July 14, 2014

Doug Kass shares his worry on EU Banks effects on European economy

I spent the better part of my early Wall Street career following the banks. I have some Street cred.

It all began when I was a Nader Raider, and I wrote three chapters in Ralph Nader's book Citibank while an MBA student at Wharton. (It began my master's thesis, and I got an A+!) I then went on to the research department at Putnam Management, where I covered the banks, government-sponsored agencies, savings and loans and selected financial companies. (Institutional Investor Magazine voted me the No. 1 buy-side banking analyst in the 1970s.)

Leading up to the Great Recession, I accurately forecast that the deepening problems in the U.S. financial sector would lead to a massive global credit crisis and economic contraction. I made a lot of money being short Countrywide Financial, Citigroup  (C), Bank of America  (BAC), AIG  (AIG), MGIC Investment  (MTG), PMI Group, Radian (RDN), Ambac  (AMBC), MBIA  (MBI), Fannie Mae, Freddie Mac and others. Most of these stocks declined by over 90% when I was short them. At one point, several dropped by 99%!

Which brings me to the current situation in Europe's financial community.

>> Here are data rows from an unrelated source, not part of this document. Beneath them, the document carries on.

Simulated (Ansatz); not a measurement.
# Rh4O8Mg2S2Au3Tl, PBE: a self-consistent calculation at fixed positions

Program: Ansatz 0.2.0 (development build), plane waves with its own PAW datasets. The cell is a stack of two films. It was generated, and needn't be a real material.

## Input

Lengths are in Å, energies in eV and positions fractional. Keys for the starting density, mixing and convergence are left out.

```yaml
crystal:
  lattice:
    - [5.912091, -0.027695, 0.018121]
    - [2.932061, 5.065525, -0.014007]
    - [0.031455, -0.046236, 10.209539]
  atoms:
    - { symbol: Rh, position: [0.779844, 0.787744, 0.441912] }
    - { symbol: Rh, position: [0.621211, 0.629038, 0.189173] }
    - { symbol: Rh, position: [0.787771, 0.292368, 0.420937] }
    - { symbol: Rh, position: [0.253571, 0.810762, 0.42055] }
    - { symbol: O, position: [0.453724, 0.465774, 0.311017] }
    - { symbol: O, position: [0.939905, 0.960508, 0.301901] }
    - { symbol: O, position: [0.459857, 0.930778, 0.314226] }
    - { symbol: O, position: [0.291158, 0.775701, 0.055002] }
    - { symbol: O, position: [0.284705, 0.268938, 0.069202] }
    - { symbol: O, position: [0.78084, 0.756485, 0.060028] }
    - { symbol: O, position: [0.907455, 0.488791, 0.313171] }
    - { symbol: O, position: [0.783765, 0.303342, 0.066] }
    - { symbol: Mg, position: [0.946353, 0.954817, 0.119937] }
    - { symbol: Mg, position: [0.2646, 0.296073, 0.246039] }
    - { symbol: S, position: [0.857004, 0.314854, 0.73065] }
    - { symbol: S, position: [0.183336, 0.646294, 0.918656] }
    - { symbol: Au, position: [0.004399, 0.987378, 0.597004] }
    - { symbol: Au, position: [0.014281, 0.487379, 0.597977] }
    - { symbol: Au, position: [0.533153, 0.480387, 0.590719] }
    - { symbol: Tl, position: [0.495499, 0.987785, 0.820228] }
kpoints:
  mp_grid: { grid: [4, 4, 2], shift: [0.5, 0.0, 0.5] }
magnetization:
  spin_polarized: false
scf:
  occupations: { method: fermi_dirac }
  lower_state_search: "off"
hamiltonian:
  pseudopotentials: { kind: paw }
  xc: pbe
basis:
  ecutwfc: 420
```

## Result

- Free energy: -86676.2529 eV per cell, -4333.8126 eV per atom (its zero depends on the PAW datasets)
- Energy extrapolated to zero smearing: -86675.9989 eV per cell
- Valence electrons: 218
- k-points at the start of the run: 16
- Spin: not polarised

Banco Espirito Santo has been viewed as a primary source of concern in the global markets this week. In reality, the Portuguese lender's credit problems and accounting irregularities are a one-off and don't represent a systemic problem.

There are more significant skeletons in the European banking closet, however, and Banco Espirito Santo doesn't reside in it.

Over the past two years, verbal jawboning by European Central Bank President Mario Draghi has artificially buoyed sovereign debt prices/values and depressed sovereign debt yields -- the banks in Europe are loaded up with this paper.

If the ECB experiment fails, the entire EU banking industry is in jeopardy, and a systemic failure will follow.

It is important to note that the European banking system is much more leveraged than that of the U.S. -- oversight and regulation is weaker, and EU banks play a greater role in their economies, as they are far larger relative to European GDP than in the U.S.

Thus far, the markets are not disconcerted and have accepted ECB policy/influence (artificial as it is).

But if, as it appears, the European recovery might be weakening (see below), therein lies the skeleton in the European banking closet. EU banks' balance sheets are filled with artificially priced and inflated notes and bonds.